I recently read over a list of songs someone had compiled that they associated with their hike of the Appalachian Trail. I found it very interesting and realized that I too had a hiking soundtrack without ever having really thought about it. Mine is less specific to the AT and more just a general hiking playlist. That said, it was heavily influenced by my long distance hike and is well suited to longer hiking trips where you are more likely to run into a range of emotions associated with the hike. So, without further ado, a list of songs I feel most strongly represent my own long-distance hiking style.
1 Almost any light classical, orchestral or symphonic
I have a hard time specifying any single one. So many seem to suit various points in the journey. There is something about nature and this music that just goes hand in hand. Something epic for the start of the journey to something slow and haunting as it nears the end.
2 “Idaho” by Yonder Mountain String Band
If ever there was a ballad for the revelry of nature, this is it. You might be put off by the bluegrass nature, but give it a chance. It really grows on you. The descriptions of beauty of the place where the narrator of the song considers the most ideal spot on earth. Listening to this song draws out memories of similar places I have been and it springs to mind when I run across them again.
3 “The Blood of Cu Chulainn” by Mychael Danna
As with number 1, this is all about the sounds and without words. I first heard it in Boondock Saints, but had all but forgotten it for a while. It recently came back to me in no small part thanks to the other list mentioned above and I think it deserves to be on this list. Of course it fits perfectly hiking through anywhere with the word ‘highlands’ in its name, but even in other areas like mountaintops and foggy morning walks it seems to bring a hop to your step and draws you into an almost otherworldly sense.

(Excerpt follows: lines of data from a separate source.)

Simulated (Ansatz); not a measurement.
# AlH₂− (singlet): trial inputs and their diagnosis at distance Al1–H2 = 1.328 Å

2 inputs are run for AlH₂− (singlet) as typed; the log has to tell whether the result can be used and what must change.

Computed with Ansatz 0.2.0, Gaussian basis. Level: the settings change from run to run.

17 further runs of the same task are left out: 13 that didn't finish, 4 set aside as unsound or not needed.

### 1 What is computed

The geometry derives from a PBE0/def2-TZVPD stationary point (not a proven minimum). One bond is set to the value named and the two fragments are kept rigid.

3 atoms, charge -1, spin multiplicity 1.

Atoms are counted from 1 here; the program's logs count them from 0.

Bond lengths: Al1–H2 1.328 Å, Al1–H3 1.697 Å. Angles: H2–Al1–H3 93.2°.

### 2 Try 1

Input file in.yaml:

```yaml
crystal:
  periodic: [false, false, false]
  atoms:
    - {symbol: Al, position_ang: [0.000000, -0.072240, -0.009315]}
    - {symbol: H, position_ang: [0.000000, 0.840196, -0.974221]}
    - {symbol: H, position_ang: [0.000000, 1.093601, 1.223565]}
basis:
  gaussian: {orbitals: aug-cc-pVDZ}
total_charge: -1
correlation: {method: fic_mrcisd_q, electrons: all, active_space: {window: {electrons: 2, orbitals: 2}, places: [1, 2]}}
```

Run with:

4 “Unwritten” by Natasha Bedingfield
This song became something of a theme song for me along the Appalachian Trail in 2006. If you are undertaking a long-distance hike, you almost certainly are facing down a sense of limitless possibilities. You are opening yourself up to hardships and being rewarded by something very special. I found that this song helped the most when it was raining. The refrain directly references rain, reminding you to open yourself up to it rather than shrink away. When there were days strait of endless rain, it helped me to take the good along with the bad instead of just focusing on the bad. It doesn’t hurt that as a writer, the book analogy hit home as well.
5 “This Ain’t Nothin’” by Craig Morgan
As I mentioned in number 4, rain was at times a hardship. There were other hardships as well and there always will be with any long-distance hike. Full shelters, poor water sources, grueling climbs, etc. It is an inescapable fact of life. This song is good when those times start getting to you, because it reminds that even the worst situation can be considered minor when compared to other events. Sure it was a killer climb in the pouring rain and all your gear is soaked, but quit complaining. There are so many others who are dealing with far worse and this was a choice you made.
6 “Can’t Go Back Now” by the Weepies
And then there is that moment when everything hits you at once. No amount of logic is going to make you change your mind. You hit a wall you never expected and now you feel that you can’t go on. You are ready to drop out. It happens to almost everyone and one of the key elements to overcoming it is having others who care with you at the moment of decision. This song is for that lowest moment. When you feel like it is going to be over by your own choice, consider the people you have met along the way and give this song a listen.
7 “Rhythm of the Heat” by Peter Gabriel
Years ago, I watched this AMV. I am not a particular fan of Peter Gabriel, but the nature of the song along with the message of coexistence between nature and humanity really strike home. It is hard not to feel the rhythm sunken deeply in the music and the sense of an almost native beat. The song flows along a wilderness path with you as if it was meant to be there.
8 “Blue Planet” by Donna Lewis
Far more mellow than the rest of the list, this is a deeply relaxing song and one that can be truly appreciated while immersed in nature. Donna Lewis has an unusual voice that few artists can match and when she does a song like this, it seems to work its way into the soul of the listener.
9 “Standing Outside the Fire” by Garth Brooks
A second country song (third if we count the bluegrass) in a list from a guy who claims to dislike country. One thing country music is very good at is a narrative song. This one is all about diving in feet first even when others can’t really understand. It is about taking the meaningful choice instead of the safe one. I suspect everyone who has done a long-distance hike can empathize with how this fits perfectly into that choice. Even now people either think I am crazy to have done any such hiking or say how they yearn to do the same thing. The difference between the latter and I is simply one of action. I had to be in it while they are content to watch longingly from the outside.
10 “Petroleum People” by Dana Hubbard
This song is soft and folkish, but sums up a lot of the returns to town while doing a long hike. You can tell how close you are to roads and towns by the amount of trash on the trail. When you are nearing a town after a long time away, you can ear the unnatural sounds and smell an awful scent that we just never notice living among it. At one point in my 2006 trip, there was a town that seemed so unnatural that the approach felt like entering Silent Hill. Machinery churned out industrial noise, the ground swiftly grew littered with debris and a smell of human waste washed up the mountainside getting stronger with every step. I don’t think anyone does a long-distance hike without running into this sense from time to time. I also don’t know of anyone who completed the trail without it changing a number of their perceptions and aspirations. It’s hard to return to the fast-paced world of the modern age and to accept the sloth that leads to over-consumption and pollution.